30 Jun 2010

Maori agribusiness trust to be resurrected - TPK boss

8:47 am on 30 June 2010

Work will begin soon to salvage the beleaguered Tekau Plus project, which aims to double exports by Maori businesses.

The $3 million agribusiness scheme was suspended in November last year, after a value for money review found few benefits for exporters from the $1.5 million spent so far.

It found the scheme was poorly governed, with poor management of conflicts of interest.

Set up in late 2007, the aim of the Te Puni Kokiri-commissioned project was to get Maori agribusinesses exporting goods worth up to $10 million within 10 years.

But the review found the greatest benefit of the scheme went to a subsidiary of the Federation of Maori Authorities, Fomana, which operates the scheme, rather than to Maori exporters.

It recommended a complete overhaul of the project's governance, which Te Puni Kokiri chief executive Leith Comer says is now underway.

Mr Comer says he accepts responsibility for the poor management of the scheme, which will be resurrected with better structures and accountability for the money spent.
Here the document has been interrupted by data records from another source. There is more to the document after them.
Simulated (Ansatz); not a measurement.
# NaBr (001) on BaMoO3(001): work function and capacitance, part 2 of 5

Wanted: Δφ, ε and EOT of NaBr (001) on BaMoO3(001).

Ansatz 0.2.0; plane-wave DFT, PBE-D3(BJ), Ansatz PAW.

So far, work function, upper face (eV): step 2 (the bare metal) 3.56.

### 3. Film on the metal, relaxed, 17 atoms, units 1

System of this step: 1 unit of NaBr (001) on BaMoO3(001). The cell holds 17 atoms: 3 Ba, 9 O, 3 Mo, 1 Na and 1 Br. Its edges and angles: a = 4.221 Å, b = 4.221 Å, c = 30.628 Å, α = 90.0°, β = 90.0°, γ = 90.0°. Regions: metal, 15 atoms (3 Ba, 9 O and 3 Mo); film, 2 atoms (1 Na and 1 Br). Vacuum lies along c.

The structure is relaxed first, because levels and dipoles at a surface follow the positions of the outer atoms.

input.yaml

He says an independent assessor will work alongside the three agencies that manage the project, to put it on a sound footing.

Tekau defended

Paul Morgan, managing director of Fomana Capital and a former board member of Tekau Plus, told Morning Report the review was incorrect when it said $1 million had gone to the organisation managing the scheme.

He says the scheme was only two years into what was supposed to be a 10-year project, and needed more time to achieve its goals.

A Hamilton manufacturer, Hayden Pohio, says his involvement in the project led to his first export order of manuka honey bars to the United States.

Tekau Plus board member Richard Jones says it's hard to avoid conflicts of interest given the tiny number of Maori companies.

The scheme's Maori Trustee, John Paki, says the project met all its contract requirements, as outlined by Te Puni Kokiri.

He doesn't accept the report's findings and adds the review had accepted that value had been delivered in less tangible forms, in terms of contacts, experience and networks.